Saturday, 8 August 2015

HIDDEN IN PLAIN VIEW by Karen Maitland

Entrance to the synagogue on Rhodes
Photo: Wkinght94
In recent months the attention of Europe’s finance ministers has been focused on Greece and I was delighted to see a letter in the national papers signed by authors and academics reminding the world of the huge legacy Greece has bequeathed to the world, from art and architecture to science, maths, astronomy, philosophy and literature. But we forget it gave us something else too. In spite of the periods of bitter civil war, there have been many centuries when Greece and Greek island people have shown us how it is possible for communities from different religions and backgrounds to live together in peace and tolerance, and with compassion for one another.

On holiday in the Greek Islands last summer, with five minutes to spare before the bus left, I managed to find the Square of the Martyred Jews in Rhodes city and, wandering into the street behind it, stumbled across one of the loveliest synagogues I’ve ever visited – Kahal Kadosh Shalom (Holy Congregation of Peace). Built in 1577, it is thought to be the oldest surviving synagogue in Greece still in use. I managed to return a few days later and spend several hours looking round the synagogue which has beautiful mosaic floor made from sea-pebbles and an amazing Jewish museum.

The Palace of the Grand Masters, Rhodes
Jewish presence on the island of Rhodes dates back to 2nd century BCE and is mentioned in the book of Maccabees. In 1500, the Grand Master of the Knights Templars expelled the Jewish community living on the island. But in 1522, Suleiman the Magnificent of the Ottoman Empire invited Jews to come to Rhodes and start a new community. Many of the Jews who came were Sephardim fleeing the horrors of the Spanish Inquisition and they found a life of peace and acceptance on the island, developing their own unique form of music and song which is heard nowhere else. By 1920’s, the Jewish population on Rhodes was around 4,500 people worshipping in six synagogues.

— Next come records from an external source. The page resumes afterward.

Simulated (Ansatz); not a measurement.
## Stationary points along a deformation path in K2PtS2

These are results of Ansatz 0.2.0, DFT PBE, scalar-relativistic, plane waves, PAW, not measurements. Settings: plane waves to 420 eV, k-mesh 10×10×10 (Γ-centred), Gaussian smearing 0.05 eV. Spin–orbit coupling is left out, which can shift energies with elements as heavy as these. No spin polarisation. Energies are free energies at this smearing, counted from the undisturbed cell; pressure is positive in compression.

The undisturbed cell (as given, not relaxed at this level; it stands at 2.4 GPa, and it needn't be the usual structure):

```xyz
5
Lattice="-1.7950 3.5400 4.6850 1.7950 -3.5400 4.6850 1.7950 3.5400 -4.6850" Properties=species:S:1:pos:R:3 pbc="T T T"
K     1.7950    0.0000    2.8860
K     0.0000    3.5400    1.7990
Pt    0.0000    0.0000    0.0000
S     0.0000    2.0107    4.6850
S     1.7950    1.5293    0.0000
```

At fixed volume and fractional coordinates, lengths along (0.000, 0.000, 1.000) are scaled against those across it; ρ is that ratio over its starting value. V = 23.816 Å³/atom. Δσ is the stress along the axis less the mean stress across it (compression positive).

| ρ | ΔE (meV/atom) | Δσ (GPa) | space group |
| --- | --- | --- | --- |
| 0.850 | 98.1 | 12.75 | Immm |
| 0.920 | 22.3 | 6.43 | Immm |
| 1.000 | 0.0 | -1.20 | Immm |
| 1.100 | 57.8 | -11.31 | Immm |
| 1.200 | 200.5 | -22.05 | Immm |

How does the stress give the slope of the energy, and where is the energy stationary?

But in 1944, the island was occupied by the Nazis and on 23rd July, a roundup of Jews began with 1673 Jews arrested and deported to Auschwitz. Only 150 survived the death camp. Today only a few Jewish families still live on Rhodes.
Interior of the Rhodes synagogue. Photo by Sailko

But through the darkness of that dreadful time, two stories from that period blaze with light. In 1944, when the Rabbi of the synagogue realised the Jews were about to be rounded up, he was fearful for the safety of their 800 year old Torah scroll and other holy manuscripts, so he took them to a close Muslim friend of his on the island - the Mufti of Rhodes. The Muslim leader said that it gave him the greatest joy in the world to cradle the precious sefer torah in his arms, and he laid it in the one place he knew the Nazis would never look for a Jewish scroll – the pulpit of the mosque! There it remained safely hidden in plain view for the whole of the war, until finally it could be restored to the Jewish Community. You can still see it in the synagogue today.
Interior of the synagogue on Rhodes showing the
floor mosaic of pebbles. Photo by Sailko

The second story concerns Bey Selahattin Ulkumen, the Muslim Consul-General of Turkey, who risked much to rescue 39 Jews from Rhodes and 13 from Cos who would otherwise have been deported to Auschwitz. In 1990, in gratitude and recognition for the Jewish lives he saved, B’nai B’rith and Yad Vashem declared him ‘Righteous among the Nations’. When the Muslim leader was asked why he had done it he simply said ‘I have to do my duty for my people and the Jews of Rhodes are my people.’

If you find yourself in the city of Rhodes this summer you can take a fascinating tour of the ancient Jewish quarter either doing it yourself using the guide book on sale in the synagogue shop or as a historical walk led by a member of the congregation. But even if you don’t have time for that, do stop in at the synagogue which is open all throughout the summer for tourists and visitors. You’ll be assured of the warmest of welcomes.


marjorie said...

Great piece! I was there when I was 22, way too long ago. Beautiful, especially the floor.

Mystica said...

Thanks for a lovely post.

carol drinkwater said...

Karen, this really moved me. Stories of Man's humanity to Man are rarely reported and this post is uplifting. I shall certainly make a visit to the synagogue. Thank you for this.

Caroline Lawrence said...

I've been there! Not inside but outside. SO beautiful. And a great blog post.

Susan Price said...

Truly inspiring.

Sue Purkiss said...

It's lovely to hear of goodness among the horror.